Quad Chart

OBJECTIVE

This research extends the capabilities of DARPA automatic speech recognition technology to a new applications dimension - namely, to a distant-talking mode that accommodates unfavorable acoustic environments. It frees the user from body-worn, hand-held, or tethered microphone equipment, and permits natural mobility in the work place - such as conference rooms, combat information centers, situation rooms, or command centers. Additionally, the technique eliminates the costly and time-consuming requirement of retraining the speech recognizer for each application environment.

APPROACH

DARPA continuous speech recognizers are typically trained for close-talking microphones. Performance and reliability are well characterized for this condition. However, more utility is gained if the user can move freely in the work place, talking at a distance from the microphone. This capability is important in "hands-busy, eyes-busy" activities - as in a command center. The foes of distant talking are ambient acoustic noise and room multi-path (reverberation), which degrade the performance of the recognizer. In this research, two techniques are combined in a synergistic way to enable speech recognizers trained for close-talking to operate reliably for distant-talking. Moreover, no expensive and laborious retraining of the speech recognizer is required.

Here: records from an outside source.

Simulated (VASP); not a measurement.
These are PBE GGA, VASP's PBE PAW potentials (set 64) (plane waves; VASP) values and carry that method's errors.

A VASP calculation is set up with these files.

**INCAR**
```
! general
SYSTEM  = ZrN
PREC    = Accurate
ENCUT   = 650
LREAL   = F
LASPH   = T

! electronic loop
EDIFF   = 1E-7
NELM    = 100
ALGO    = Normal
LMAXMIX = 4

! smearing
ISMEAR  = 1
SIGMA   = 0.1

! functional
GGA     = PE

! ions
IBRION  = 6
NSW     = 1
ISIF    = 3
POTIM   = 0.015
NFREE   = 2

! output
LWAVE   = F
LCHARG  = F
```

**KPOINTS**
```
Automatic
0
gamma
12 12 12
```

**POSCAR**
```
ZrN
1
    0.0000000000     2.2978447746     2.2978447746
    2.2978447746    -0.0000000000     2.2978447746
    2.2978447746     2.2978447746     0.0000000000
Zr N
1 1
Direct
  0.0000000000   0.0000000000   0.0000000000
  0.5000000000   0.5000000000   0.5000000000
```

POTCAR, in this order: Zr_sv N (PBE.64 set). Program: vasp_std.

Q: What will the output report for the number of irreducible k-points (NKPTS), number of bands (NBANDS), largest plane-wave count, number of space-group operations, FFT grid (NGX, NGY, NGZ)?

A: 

The method accomplishes a continuous mapping of speech features which are distorted by reverberation and noise into the equivalent of those obtained from close-talking. First, a microphone array is used to capture the distant speech source. In the initial implementation, this array is a line array of 23 first-order gradient electret microphones whose outputs are processed for delay-sum beam forming. The array beam mitigates interfering noise and room reverberation, but does not eliminate it completely. Second, a neural network, constituting a multi-layer perceptron, is used to learn the residual multi-path and noise distortion and adapt its weights to achieve an input-to-output mapping that compensates for the residual acoustic distortions.

ACCOMPLISHMENTS

The speech features mapped by the neural network are cepstral coefficients and energy. The neural network is trained on a small amount of stereo speech data, composed of simultaneous close-talking and distant-talking samples. This small amount of adaptation data is negligible compared to the hours of data required to retrain the speech recognizer for a specific environment. Performance measurements on continuous speech recognition show that the prototype Microphone Array and Neural Network (MANN) system is capable of elevating the recognition accuracy of DARPA speech recognizers to acceptable operational levels when they are used for distant-talking in noisy and reverberant environments (computer rooms and conference rooms with ambient acoustic noise of 60-70 dBA).

Gender dependent neural networks have been trained to accommodate more adaptation data. Experimental results show that the microphone array neural network speech recognition system that makes use of this gender dependent neural networks can outperform a recognizer retrained on distant-talking speech, which previously has been thought of as the performance upper bound for distant-talking speech recognizers.

A new objective function for the neural network has been developed, which maximizes the likelihood of distant-talking speech data given the transcription. This Maximum Likelihood Neural Network (MLNN) does NOT require stereo for training. A simplified version of the MLNN has been implemented on a multiprocessor parallel computer (NCUBE IIs). Performance evaluations demonstrate that the simplified version of the MLNN can produce distant-talking speech recognition accuracies that are comparable to those for the neural network which uses stereo data.

The MLNN has been implemented for workstation environments as well as multiprocessor machines. In this way, the workstation microphone array and neural network can be operated in a single machine.

A real-time distant-talking speech recognizer for conversational-speech interface applications has been implemented. This system aims to demonstrate the synergetic use of the microphone array and the neural network for distant-talking speech recognition in terms of both performance and speed.

In parallel work, the microphone array has been increased in sophistication to embody sound capture with spatial selectivity in 3-dimensions. A Matched-Filter processing of every sensor in a 2-dimensional array provides this capability.

Comprehensive experiments on the combination of Matched-Filter array and Maximum Likelihood Linear Regression have been conducted. Recognition performance is significantly improved by using Matched-Filter processing.

The robust distant-talking speech recognition techniques developed at the CAIP Center have been applied to Broadcast News speech recognition.

The CAIP computer cluster has been maintained in service for the DARPA Speech Community.

CURRENT PLAN

A working prototype of the neural network simulator will be prepared for delivery. A comprehensive final project report and documentation of the neural network simulator will also be delivered.

TECHNOLOGY TRANSITION

A complete line-array microphone system has been exported to the DARPA group at Carnegie Mellon University.

The CAIP Center speech group participated for the first time in the recent DARPA HUB4 competition, using a recognizer system of original design. Design data for this recognizer and the evaluation results have been made available to the community.

The microphone array and neural network speech recognition system has been modified for use as a conversational speech interface for the DARPA IC&V program (DISCIPLE system). An initial effort has commenced to program this complete system for real-time performance.